Who say's Corporate America has ethics?

Do most large corporate entities function on a certain amount of unethical behaviour? Should X amount of corruption be factored into every corporate environ’s equation of functioning properly?

I have worked in the corporate world for many years, I have seen the old replaced by the young, proud fathers and husbands bumping their secretaries, and financial reports embelished to show inflated gains.
I have worked in corporations who demonstrate the converse as well. Good working environments, open door management tactics, outsourcing their financial departments to try and thwart internal bias, quality control departments ensuring employees are happy…the whole nine yards…
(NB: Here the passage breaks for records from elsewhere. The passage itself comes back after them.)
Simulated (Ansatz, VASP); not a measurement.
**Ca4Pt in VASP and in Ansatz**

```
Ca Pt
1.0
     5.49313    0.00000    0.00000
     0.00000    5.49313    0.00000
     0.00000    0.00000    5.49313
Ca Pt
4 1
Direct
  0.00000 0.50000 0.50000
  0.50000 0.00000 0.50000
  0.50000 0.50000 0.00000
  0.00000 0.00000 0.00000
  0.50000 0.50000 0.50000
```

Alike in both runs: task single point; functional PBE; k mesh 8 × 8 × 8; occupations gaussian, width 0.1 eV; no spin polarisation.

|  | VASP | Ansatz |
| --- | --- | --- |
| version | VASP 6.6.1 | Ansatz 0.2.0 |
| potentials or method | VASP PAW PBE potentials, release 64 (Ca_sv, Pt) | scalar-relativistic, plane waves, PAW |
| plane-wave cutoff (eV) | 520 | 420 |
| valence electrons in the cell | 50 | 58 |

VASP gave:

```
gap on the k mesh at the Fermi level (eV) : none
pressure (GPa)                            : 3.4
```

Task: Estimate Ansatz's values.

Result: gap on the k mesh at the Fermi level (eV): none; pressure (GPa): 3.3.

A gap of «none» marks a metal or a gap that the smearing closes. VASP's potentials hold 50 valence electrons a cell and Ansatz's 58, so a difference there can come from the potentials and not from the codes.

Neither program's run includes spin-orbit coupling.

Puting the facts together and looking at corporate life as a whole, I would go as far as to say that there is a certain underlying amount of corruption and unethical behaviour out there in each of the corporations I have worked for. But to me (working in the marketing and advertising/PR) realm, I can safely say I had the chance to stay away from the career busting, gigantic decision making aspect of corporate life. I basically try to get people to invest in the corporations I work for… But there is a certain amount of office flirtation, “…psst…don’t tell out supervisor …” and that kind of thing.
However, should we deduce these companies that are headlining lately (Enron, Worldcon, Xerox) started off their respective businesses wanting to breach the system by lying and cheating their way to world monopolies…? I doubt it.

Along the way, there were certainly corruptions and unethical practice, but I’d say those were the natural progression of monster corporations like the above mentioned. Cut a corner here, embelish that there, etc…etc… It’s companies like Arthur Anderson who ‘lose documents’ and ‘shred’ scandalous materials, that are making news groups turn their heads and perk up their ears. Unethical practices and scandalous happenings will forever be in corporate America, its the CEO’s who hope their company is not profiled on Dateline as having a ‘less than honest’ reputaion. Unethical practice is out there, no doubt, the question lies in can corporate giants limit and possibly irraticate dishonesty and unethical behaviour? Just how deep does this problem go with-in the corporate psyche? Can corporate corruption be stopped?

Ironically, it can be curbed by the free market as a whole developing a moral compass. The only problem is right now the proverbial lodestone is missing, so it does not know what direction to point to.

capacitor, would you care to be less mystical with respect to the free market developing this compass?

Here, since it seems apropros, is the latest Krugman column on the recent spate of scandals. I think he does a good job here of explaning what’s been going on in each case with his ice cream parlor analogy.

BTW, I suspect that people “bumping” co-workers, including esp. people bumping subordinates, happens in many contexts, not just corporate ones. I have many thoughts on the issue of subordinate-bumping. That said, IMO, the issue of workplace bumpage and the issue of book-cooking in the Fortune 500 should be kept separate.

Mandlestam. I liked the article, and Krugman does put an interesting twist on his Flavors of Fraud.

From the Article:

There is much more to be said about this, but to sum it up, if an invester does not think your chunky monkey ice cream will sell, then change the name and LIE LIE LIE… Because it’ll sell in the future right? Wrong!!! Unless your Pfizer Inc and marketing something that will help a man with this male-hood. That problem will be around for ever!

as for the corporate bumping I could have left that out, I see your point, and yes it does transcend corporate worlds.